How to optimise updating a large octree?

ryan · December 9, 2018, 1:55pm

Hey Everyone,

I’ve got a scene with a lot of meshes. Performance wasn’t too good and I only actually need a few meshes on screen at one time. So I created an octree for the scene using scene.createOrUpdateSelectionOctree() which worked wonderfully!

The issue I have now is that whenever I add or remove a mesh from the scene (a static one, not a dynamic one) I have to call scene.createOrUpdateSelectionOctree() again, which takes about 100ms for the call to complete and the scene skips.

I need to keep these meshes as static to keep the performance gains of the octree over time.

Is there a better way to do this?

As a side question: Is there also a better way to handle dynamic content in the scene octree?. I am adding and removing meshes from scene.selectionOctree.dynamicContent all the time. I add a mesh and it doesn’t show and I then I remember I have to add it to the dynamic content array too, or rebuild the octree.

So it really goes to the topic question. Is there a way to optimise the octree for updates? Both in performance and API?

Deltakosh · December 9, 2018, 5:30pm

This is a tough question as the octree is mostly a static structure.

But I’m sure I can optimize it if you only add new and does not remove existing ones

Can you share a repro on the phone?

ryan · December 10, 2018, 8:37am

Hmm… it will be removing and adding. Is there a better way to approach this?

Just imagine a scene with 50000 “objects”. Then put them into an octree. Then start adding and removing some around the place. And just keep increasing that number of objects

I can put a little demo together in the playground. But I thought it was quite a simple use case?

Pryme8 · December 10, 2018, 4:14pm

Are you gonna have 50000 objects that are unique? How many draw calls are you keeping it down to? With correct instancing and with the normal culling methods what kind of performance are you getting?

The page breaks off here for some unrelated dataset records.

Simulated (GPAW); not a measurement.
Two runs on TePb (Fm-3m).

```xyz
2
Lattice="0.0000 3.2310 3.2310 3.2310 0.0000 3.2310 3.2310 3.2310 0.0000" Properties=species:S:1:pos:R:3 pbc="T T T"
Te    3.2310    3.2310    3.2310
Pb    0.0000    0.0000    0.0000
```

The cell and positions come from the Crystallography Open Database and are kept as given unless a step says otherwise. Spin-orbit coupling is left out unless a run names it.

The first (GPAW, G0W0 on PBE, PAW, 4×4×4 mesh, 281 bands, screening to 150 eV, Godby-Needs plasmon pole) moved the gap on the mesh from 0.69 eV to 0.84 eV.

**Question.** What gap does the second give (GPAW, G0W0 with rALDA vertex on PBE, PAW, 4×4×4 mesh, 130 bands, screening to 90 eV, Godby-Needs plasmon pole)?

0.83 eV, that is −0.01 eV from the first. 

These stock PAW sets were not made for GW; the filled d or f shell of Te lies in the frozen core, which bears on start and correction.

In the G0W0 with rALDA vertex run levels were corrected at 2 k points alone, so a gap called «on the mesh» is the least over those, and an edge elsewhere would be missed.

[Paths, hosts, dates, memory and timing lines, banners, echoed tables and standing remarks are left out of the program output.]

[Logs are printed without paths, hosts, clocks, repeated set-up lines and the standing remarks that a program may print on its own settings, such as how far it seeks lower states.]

Deltakosh · December 10, 2018, 4:15pm

It is a simple use case but not a simple algorithm
Remember that JavaScript has only ONE thread so that could easily be done with threads is tough to do in JS

Pryme8 · December 10, 2018, 4:25pm

https://playground.babylonjs.com/#AYMY34

Here is an easy test environment for what you are doing and messing around with Octrees and performance.

ryan · December 11, 2018, 2:36pm

Thanks so much guys.

I appreciate the effort it takes.

I’ll pop together a demo with the instanced spheres with an octree, with a timer adding and removing spheres.

I am using instancing to get the draw calls down.

For me it is actually a bigger issue removing objects from the octree. I can add items as dynamic and it won’t be a big performance hit for a while, then I can rebuild the octree just once. But I can’t remove objects. I guess i could just hide them and then do the same thing, batch update the octree. But it still isn’t optimal, there will be a bit of a “skip” as it updates.

Deltakosh · December 11, 2018, 3:20pm

With your demo I’ll be able to improve that situation:)

ryan · December 13, 2018, 2:35pm

I’ve put together a small demo.

https://playground.babylonjs.com/#AYMY34#1

Deltakosh · December 13, 2018, 2:38pm

Can you create an issue on the repo for it? I’ll try to work on it asap

ryan · December 13, 2018, 3:07pm

Thanks so much!!!

Deltakosh · December 17, 2018, 5:50pm

Here we are:
https://playground.babylonjs.com/#AYMY34#2

I also added octree.removeMesh()

Hope you like it!

ryan · December 18, 2018, 6:38am

Thanks! That’s awesome. Should keep me going for the next 6 months

ryan · December 31, 2018, 5:50am

So. I’ve found out it isn’t the best idea.

If you start adding too many meshes, even very simple ones that are instanced, you quickly use up the system memory. Also, adding and removing meshes starts causing issues with the garbage collector.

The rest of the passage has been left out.